Scrape UK Property Prices from Rightmove (Sold Prices) with Python
Rightmove is one of the most useful public sources for UK property sold-price comps.
In this tutorial we’ll build a practical “dataset builder” that:
- searches Rightmove sold-property results for an area
- paginates through results (incremental)
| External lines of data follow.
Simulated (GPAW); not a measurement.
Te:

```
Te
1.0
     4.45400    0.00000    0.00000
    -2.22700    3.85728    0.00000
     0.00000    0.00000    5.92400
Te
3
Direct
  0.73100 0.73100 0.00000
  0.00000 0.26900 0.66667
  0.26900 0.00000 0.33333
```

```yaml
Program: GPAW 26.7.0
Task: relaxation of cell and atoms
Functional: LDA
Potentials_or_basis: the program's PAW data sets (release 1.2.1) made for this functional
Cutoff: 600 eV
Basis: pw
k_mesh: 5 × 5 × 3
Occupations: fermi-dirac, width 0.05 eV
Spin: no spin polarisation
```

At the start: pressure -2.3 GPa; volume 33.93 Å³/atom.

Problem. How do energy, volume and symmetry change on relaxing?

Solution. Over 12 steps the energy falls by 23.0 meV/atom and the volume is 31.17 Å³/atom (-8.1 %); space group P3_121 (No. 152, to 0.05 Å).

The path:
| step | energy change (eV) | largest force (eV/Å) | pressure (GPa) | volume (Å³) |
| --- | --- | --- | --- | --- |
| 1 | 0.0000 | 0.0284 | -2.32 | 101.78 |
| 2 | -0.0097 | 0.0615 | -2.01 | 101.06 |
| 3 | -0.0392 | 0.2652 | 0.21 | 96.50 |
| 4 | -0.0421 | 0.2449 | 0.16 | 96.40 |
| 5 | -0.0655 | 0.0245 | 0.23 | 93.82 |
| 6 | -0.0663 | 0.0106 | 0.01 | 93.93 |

- extracts key fields from listing cards
- deduplicates by a stable listing identifier
- exports to CSV (and JSONL if you want)
We’ll keep the scraper honest:
- Rightmove HTML and APIs change over time
- some fields may be missing on some cards
- you should respect robots / ToS and throttle requests

Property portals rate-limit aggressively once you paginate or run daily jobs. ProxiesAPI gives you a consistent, proxy-backed request layer so your dataset builds don’t die mid-crawl.
What we’re scraping (page + structure)
Rightmove sold property results are served as a search results page that contains listing cards. The key things we want:
- a stable listing id (often present in links)
- address / title
- sold price (if shown)
- sold date (if shown)
- property type
- bedrooms
- estate agent (sometimes)
- listing URL
The big win: you can build a comps dataset without visiting every detail page by extracting from results cards first.
A quick sanity check
curl -sL "https://www.rightmove.co.uk/house-prices.html" | head -n 5
If you get blocked or challenged, that’s where a proxy layer helps.
Setup
python -m venv .venv
source .venv/bin/activate
pip install requests beautifulsoup4 lxml pandas
We’ll use:
requestsfor HTTPBeautifulSoup(lxml)for parsingpandasjust to make CSV export easy (optional)
ProxiesAPI request helper (drop-in)
ProxiesAPI typically fits as a network wrapper: you keep your parsing logic unchanged, but route requests through a proxy endpoint.
Below is a simple pattern that works well for “HTML-in, HTML-out” scrapers.
Create rightmove_scraper.py and set an env var:
export PROXIESAPI_KEY="YOUR_KEY"
import os
import time
import random
import urllib.parse
import requests
PROXIESAPI_KEY = os.getenv("PROXIESAPI_KEY", "")
TIMEOUT = (15, 45) # connect, read
session = requests.Session()
session.headers.update({
"User-Agent": "Mozilla/5.0 (Macintosh; Intel Mac OS X 10_15_7) AppleWebKit/537.36 (KHTML, like Gecko) Chrome/123 Safari/537.36",
"Accept-Language": "en-GB,en;q=0.9",
})
def fetch_html(url: str, *, use_proxiesapi: bool = True) -> str:
"""Fetch HTML. If use_proxiesapi is True, route the request via ProxiesAPI."""
if use_proxiesapi:
if not PROXIESAPI_KEY:
raise RuntimeError("Set PROXIESAPI_KEY env var")
# Generic proxy pattern: ProxiesAPI fetches the target URL and returns HTML.
# Adjust the endpoint/params to your ProxiesAPI account’s format.
proxied = (
"https://api.proxiesapi.com"
f"?api_key={urllib.parse.quote(PROXIESAPI_KEY)}"
f"&url={urllib.parse.quote(url, safe='')}"
)
r = session.get(proxied, timeout=TIMEOUT)
else:
r = session.get(url, timeout=TIMEOUT)
r.raise_for_status()
return r.text
def polite_sleep(min_s=1.0, max_s=2.5):
time.sleep(random.uniform(min_s, max_s))
Notes:
- The parsing stays the same whether you use proxies or not.
- If you run this daily or at scale, add retries and exponential backoff.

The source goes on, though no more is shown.